Friday, September 27, 2019

Data Sublanguage Part 2: Data Manipulation and Definition

Revised 10/10/2019.

In Part 1 we showed that Codd intended in 1969 to base the RDM on axiomatic set theory (AST) and second order logic (SOL) to accommodate relation-valued domains (RVD) (i.e., sets of sets), but that for the benefit of relational advantages and to avoid SOL problems he had to trade off the expressive power of AST/SOL for the simple set theory (SST) of proper sets (i.e., relations in normal form) expressible in first order predicate logic (FOPL) and, thus, computational for relational completeness[1]. He retained the power of the former for applications by hosting a relationally complete FOPL-based language expressing the RA in computationally complete programming languages (CCL).

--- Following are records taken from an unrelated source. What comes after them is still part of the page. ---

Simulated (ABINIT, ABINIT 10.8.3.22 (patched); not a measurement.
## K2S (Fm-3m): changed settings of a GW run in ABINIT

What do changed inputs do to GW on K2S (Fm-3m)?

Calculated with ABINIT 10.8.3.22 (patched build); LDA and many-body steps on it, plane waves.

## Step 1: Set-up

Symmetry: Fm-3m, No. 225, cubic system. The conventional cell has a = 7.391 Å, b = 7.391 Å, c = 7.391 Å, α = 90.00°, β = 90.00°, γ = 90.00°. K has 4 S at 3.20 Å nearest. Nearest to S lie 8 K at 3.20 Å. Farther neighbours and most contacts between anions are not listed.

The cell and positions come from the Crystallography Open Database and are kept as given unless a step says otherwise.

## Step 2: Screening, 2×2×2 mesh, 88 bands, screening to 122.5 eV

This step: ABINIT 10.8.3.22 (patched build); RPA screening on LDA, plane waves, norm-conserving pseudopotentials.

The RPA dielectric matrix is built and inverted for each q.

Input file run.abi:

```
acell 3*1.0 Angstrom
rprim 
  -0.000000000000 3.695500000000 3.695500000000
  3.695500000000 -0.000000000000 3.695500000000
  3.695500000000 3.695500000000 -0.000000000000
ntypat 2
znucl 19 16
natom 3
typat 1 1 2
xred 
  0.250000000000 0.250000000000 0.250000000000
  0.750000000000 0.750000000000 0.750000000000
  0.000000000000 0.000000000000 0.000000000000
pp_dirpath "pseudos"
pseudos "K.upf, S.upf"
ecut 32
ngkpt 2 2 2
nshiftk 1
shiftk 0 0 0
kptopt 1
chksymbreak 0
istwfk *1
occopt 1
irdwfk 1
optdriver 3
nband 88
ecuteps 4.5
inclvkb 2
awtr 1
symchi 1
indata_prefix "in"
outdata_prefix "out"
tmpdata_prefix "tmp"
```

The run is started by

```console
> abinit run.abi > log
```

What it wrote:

We also alerted to an important, but unnoticed detail: data sublanguage appeared in the 1970 paper -- in 1969 Codd referred to retrieval sublanguage. This can be understood only with reference to the theoretical foundation of the RDM.

Retrieval Sublanguage

Retrieval sublanguage notwithstanding, the 1969 paper states, seemingly contradictorily:

“We now assert that a data bank is a collection of time-varying relations ... of assorted degrees. As time progresses, each n-ary relation may be subject to insertion of additional n-tuples, deletion of existing ones, and alteration of components of any of its existing n-tuples.”[2]
The problem is, however, that:
“Mathematical relational theory is a particular expression of standard finite SST and FOPL (these two formal systems are compatible in the sense that SST, its axioms and its theorems can be expressed using the language of FOPL). In set theory all sets are persistent subsets of a pre-existing universe and the semantics (i.e., the valid interpretations of the theory) do not include any concept of an object that can change. There are only set transformations: sets are neither created from scratch, and a derived set does not replace the existing set from which it derives and to which it bears a relationship -- there is a mapping between them (a specification is derived from an existing specification). Thus, a relation is a specific subset of a fixed pre-existing universe and it does not have "time-varying membership", nor can any symbol in the object language be given a time-varying instantiation.”
--David McGoveran

In other words, mathematical relational theory only describes relationships between relations: every RA operation "selects" a relation bearing a relationship to existing relations. 'Creating' or 'updating' in the database sense conventionally understood in the industry as "initial" (input, old) and "final" (output, new) relations, namely an assignement of the form:

R = R-(exising tuples to be deleted) + (new tuples to be inserted) + (existing, but modified tuples)

is outside SST/FOPL (and, thus, the RDM). An "insert", for example, is not a modification of an existing relation: it does not add tuples to it, but specifies a different relation that has a relationship to it -- a union with the database of a set of zero or more tuples selected from the complement of the database relative to its fixed Universe of Discourse (UoD), that derived relation of zero or more tuples satisfying some logical expression of the relationship[3]. 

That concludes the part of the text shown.